Strong earnings growth
United Rentals (URI) stock gained 4.3% during after-hours trade yesterday after the company announced strong fourth-quarter results wherein its top and bottom lines both improved significantly YoY. For the quarter, the equipment rental company reported adjusted EPS of $4.85, which was 45.2% higher than the year-ago quarter’s adjusted EPS of $3.34.
The robust earnings growth was mainly driven by higher revenues, increased rental rates, and lower taxes. Nonetheless, United Rentals’ adjusted EPS fell short of analysts’ consensus estimate of $4.90.
The company’s total revenues of $2.31 billion surpassed the Wall Street estimate of $2.22 billion and marked a YoY increase of ~20%, primarily driven by the robust performance of its Equipment Rentals segment. The Equipment Rentals division accounted for 86% of United Rentals’ fourth-quarter revenues. The segment’s sales grew 20.8% YoY to ~$2.0 billion, mainly driven by a 16.8% increase in volume and a 2.2% rise in rental rates.
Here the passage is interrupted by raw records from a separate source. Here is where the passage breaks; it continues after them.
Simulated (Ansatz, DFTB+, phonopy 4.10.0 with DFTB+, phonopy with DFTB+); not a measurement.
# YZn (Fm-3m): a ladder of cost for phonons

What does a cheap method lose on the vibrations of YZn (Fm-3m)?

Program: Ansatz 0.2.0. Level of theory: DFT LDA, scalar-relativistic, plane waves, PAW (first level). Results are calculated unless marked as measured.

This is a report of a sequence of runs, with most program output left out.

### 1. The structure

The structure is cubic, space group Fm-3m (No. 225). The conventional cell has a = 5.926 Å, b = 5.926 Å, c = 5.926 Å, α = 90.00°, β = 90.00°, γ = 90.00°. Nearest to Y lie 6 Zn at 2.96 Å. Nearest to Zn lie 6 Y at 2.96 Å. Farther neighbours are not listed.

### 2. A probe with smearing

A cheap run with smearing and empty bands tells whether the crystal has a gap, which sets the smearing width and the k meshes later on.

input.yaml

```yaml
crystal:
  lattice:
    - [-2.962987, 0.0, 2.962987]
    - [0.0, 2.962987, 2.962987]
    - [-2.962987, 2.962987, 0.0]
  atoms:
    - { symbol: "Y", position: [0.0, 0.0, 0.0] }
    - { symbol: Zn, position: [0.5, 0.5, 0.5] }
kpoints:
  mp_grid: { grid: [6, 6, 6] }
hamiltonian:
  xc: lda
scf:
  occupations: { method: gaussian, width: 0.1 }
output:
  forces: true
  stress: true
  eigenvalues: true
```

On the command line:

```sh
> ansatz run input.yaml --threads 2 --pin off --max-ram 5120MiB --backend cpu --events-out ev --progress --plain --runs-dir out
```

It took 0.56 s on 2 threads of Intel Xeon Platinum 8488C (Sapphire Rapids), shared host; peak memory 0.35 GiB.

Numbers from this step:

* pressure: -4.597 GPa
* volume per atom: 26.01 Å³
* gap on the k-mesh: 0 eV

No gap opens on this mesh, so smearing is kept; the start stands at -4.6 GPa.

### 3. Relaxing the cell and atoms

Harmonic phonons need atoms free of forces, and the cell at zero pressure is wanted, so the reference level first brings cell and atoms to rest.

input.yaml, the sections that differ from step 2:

Fourth-quarter total gross margin expanded 30 basis points to 43.3%. An improved gross margin along with lower expenses as a percentage of revenues led to a 90 basis-point increase in the pre-tax margin, which reached 18.4%.
Adjusted EBITDA for the quarter grew 18% YoY and touched a record level of $1.12 billion. Nonetheless, the adjusted EBITDA margin contracted 90 basis points to 48.4% due to a slightly negative impact from acquisitions made in 2018.
Furthermore, the enactment of the Tax Cuts and Jobs Act led to a massive decline in the effective tax rate. It fell to 25.7% from 38.6% in the year-ago quarter, which resulted in a benefit of $0.86 to United Rentals’ fourth-quarter adjusted EPS.
United Rentals expects the strong business momentum to continue in 2019 and believes it will continue outperforming its peers. The heavy equipment rental services provider reiterated its forecast for the current year. The company continues to expect revenues in the range of $9.15 billion–$9.55 billion, a YoY growth range of 14%–19%. Adjusted EBITDA for the year is anticipated to come in between $4.35 billion and $4.55 billion, signifying YoY growth of 13%–18%.
United Rentals’ major competitors (XLI) including Caterpillar (CAT), Crane Company (CR), and Gates Industrial’s (GTES) are yet to report their fourth-quarter results. Analysts expect their fourth-quarter EPS will increase 38.4%, 29.7%, 18.2%, respectively, on a YoY basis.